Two weeks ago, the Red Raiders shocked the No. 3 Sooners and college football when they defeated the potential national championship contender in Norman 41-38. They were only the third team to defeat Oklahoma at home in the Bob Stoops era.
They came back the next week to face lowly, unranked Iowa State. But, the Cyclones easily defeated them by a score of 41-7.
So what happened?
“We don’t know to handle success, obviously,” said Texas Tech head coach Tommy Tuberville.
They had an impressive 572 yards against the Sooner and only 290 against Iowa State. In addition, 12 of the 15 possessions Tech had ended in punts or interceptions.
“I keep telling everybody, you can’t win games and championships with offense every week,” Tuberville said. “Your offense is going to have a bad game. You’ve got to have a defensive football team.”
In the loss to Iowa State, who had not won a conference game, the defense gave up 512 yards, 368 of those yards were rushing and the Cyclones took an early 21-0 lead. Credit has to be given to the Cyclones’ offensive line who held their own in the game. Iowa State quarterback Jarred Barnett, who is known for his mobility, rushed for more than 100 yards. The Red Raiders could not contain him consistently. Mobile quarterbacks such as Barnett and Baylor’s Robert Griffin have consistently been a problem for the Red Raider defense.
An important factor of the game was that the Cyclones had possession of the ball for 40 minutes of the game, giving the Red Raiders little time to score and putting a lot of pressure on the defense, who is ranked 93rd nationally. The offense was waiting impatiently on the sideline for most of the game.
In a span of three weeks, the team went from being unranked with no votes, to ranked 19th by the Associated Press, to receiving no votes again.
“We’re exactly the same team,” he said. “We just played totally opposite of the way we played against Oklahoma.”
Although the game against Iowa State did not turn out how the Red Raiders had hoped, the offense is still ranked 14th nationally in scoring with an average of 29 points per game.
But Seth Doege, who was Tech’s hero when they defeated Oklahoma, finished the game against the Cyclones 16-of-32 for 171 yards and two interceptions. They completed a mere three of 13 third down conversions and punted the ball nine times.
“We’re not fast enough, we’re not quick enough, we’re not big enough on the defensive line to say we can go lineup and just shut anybody down on defense,” Tuberville said. “Or we’re not good enough on offense experience-wise to say we can go out and score 40, 50 points every time we lineup unless we have a lot of confidence.”

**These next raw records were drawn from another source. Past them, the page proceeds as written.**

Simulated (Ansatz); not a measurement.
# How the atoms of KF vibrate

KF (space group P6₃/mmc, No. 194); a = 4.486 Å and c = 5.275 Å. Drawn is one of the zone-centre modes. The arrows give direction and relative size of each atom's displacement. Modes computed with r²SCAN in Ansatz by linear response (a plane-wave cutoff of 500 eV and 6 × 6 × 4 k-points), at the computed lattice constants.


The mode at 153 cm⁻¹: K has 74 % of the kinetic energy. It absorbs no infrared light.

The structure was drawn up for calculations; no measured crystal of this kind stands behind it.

The real question is, who is Texas Tech? Was the fluke defeating Oklahoma or losing to Iowa State?
“[Texas Tech] will come into Austin mad,” said Texas head coach Mack Brown. “Iowa State is one of those teams that when they get you like they did us last year, they relish that opportunity.”
It is not clear why Tech’s dramatic breakdown occurred last Saturday or how exactly they potentially ruined Oklahoma’s national championship hopes, but it is clear they are coming to Austin on Saturday determined for the “W.”